The worst part of living in places like this is how identity and individuality are continually denigrated and negated. In such an identically reproduced environment, families are slotted and rendered visible to the state like an array of bricks, products in a store, or numbers in a developer's bottom line. We have to regain the idea that housing is for people.
I understand that “business” might be necessary to produce the amount of housing that we need in the world, but we can't forget that housing is a human right. Houses are not just for sale. Houses are for people, and we have to think of them first and last. That is why landscape—by which I mean everything found in and around the sites where we build—is so primary in my practice. Architecture is always immersed in its surroundings—it impacts everything around it and, in turn, is impacted by everything around it. I think architects are always building the city even if we're only focused on architecture itself. I do not completely see a separation between architects, landscape architects, urban designers, or urban planners. The context surrounding a house becomes part of the house immediately. A house cannot survive on its own. This is a responsibility sometimes forgotten by us architects.
The bigger question is how we start to design value into housing. While financial models and resale prices might be the indicator of value right now, we can imagine a better system in which value is actually determined by the quality of life in these homes.
Houses for $8K
In Mexico, what we call social housing is actually for people that have a formal job, which doesn't even come close to covering the full spectrum of people in dire need of housing across the country. There is a government program in Mexico that certifies a kind of affordable housing for the poorest people in the most rural areas of the country—people with no formal income or access to credit and who cannot afford a house in one of the other massive social housing developments I touched on earlier. These programs are not part of Infonavit but part of other governmental organizations that provide subsidies for the construction of housing, such as CONAVI and FONHAPO, as well as some other socially conscious private-sector financial creditors committed to advancing the public interest by minimizing their profits.

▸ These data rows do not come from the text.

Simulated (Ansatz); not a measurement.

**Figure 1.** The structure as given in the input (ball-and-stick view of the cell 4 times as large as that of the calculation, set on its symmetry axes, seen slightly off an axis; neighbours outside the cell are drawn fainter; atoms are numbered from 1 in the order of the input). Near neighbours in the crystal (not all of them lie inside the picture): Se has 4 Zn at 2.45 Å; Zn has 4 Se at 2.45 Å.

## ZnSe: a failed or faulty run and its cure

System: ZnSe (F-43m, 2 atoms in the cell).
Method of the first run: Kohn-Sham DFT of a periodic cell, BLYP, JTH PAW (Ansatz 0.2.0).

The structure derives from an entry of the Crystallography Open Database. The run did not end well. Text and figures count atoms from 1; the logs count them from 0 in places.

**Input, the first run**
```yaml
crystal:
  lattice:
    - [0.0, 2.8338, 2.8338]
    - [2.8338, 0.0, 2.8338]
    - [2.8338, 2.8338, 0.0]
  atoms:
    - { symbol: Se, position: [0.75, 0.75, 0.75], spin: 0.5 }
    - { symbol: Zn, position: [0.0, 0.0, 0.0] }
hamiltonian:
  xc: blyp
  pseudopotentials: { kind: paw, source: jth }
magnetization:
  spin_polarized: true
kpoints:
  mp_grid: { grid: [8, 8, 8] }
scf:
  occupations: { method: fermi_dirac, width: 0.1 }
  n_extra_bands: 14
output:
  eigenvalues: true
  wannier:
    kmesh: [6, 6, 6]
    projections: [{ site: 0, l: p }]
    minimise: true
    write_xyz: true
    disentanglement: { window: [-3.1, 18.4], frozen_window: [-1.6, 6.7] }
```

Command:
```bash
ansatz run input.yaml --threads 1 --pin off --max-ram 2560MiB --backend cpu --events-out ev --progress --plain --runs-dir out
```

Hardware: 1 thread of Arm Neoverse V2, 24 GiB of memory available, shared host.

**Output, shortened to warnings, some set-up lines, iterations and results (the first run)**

The need for housing like this in lower-class populations is incredible, and so the program has been subsidizing the development of new houses that could be built for $8,000. This is not a price we can build with in the U.S., but we can build with that money in Mexico. It's not a lot, but we can do it. Many different companies, contractors, et cetera have been working with the government to develop new models of houses, because in Mexico all of this is privatized. There are almost 100 models on the market, and they are being built all over the country. They are all archetypal houses, you know, like with pitched roofs—all super compact, 43 square meters, and not flexible enough to allow for any kind of growth. The program places a lot of restrictions on what the house can be.
Iwan Baan
Interior of Sustainable Housing in Ciudad Acuña
We were hired by a financial institution to design another model. We started to conduct interviews in the field with potential clients. We did almost 2,000 interviews—very quick interviews, simple and graphic, in order to understand what local people wanted. And one incredible conclusion we found is that everyone really did want a house that looked like a house, which is indicative of how deep this image of the archetypal house has permeated into Mexican society and become a part of it. I found this super interesting, because in Mexico, when people build their own houses, they traditionally build them with flat roofs and leave the steel bars sticking out of the top. The landscape of the whole country is covered with construction like this. In the past, the steel bars have really been a symbol of hope—a way of saying, “I'm going to do the second floor when I have more money.” It was a statement and promise of future growth.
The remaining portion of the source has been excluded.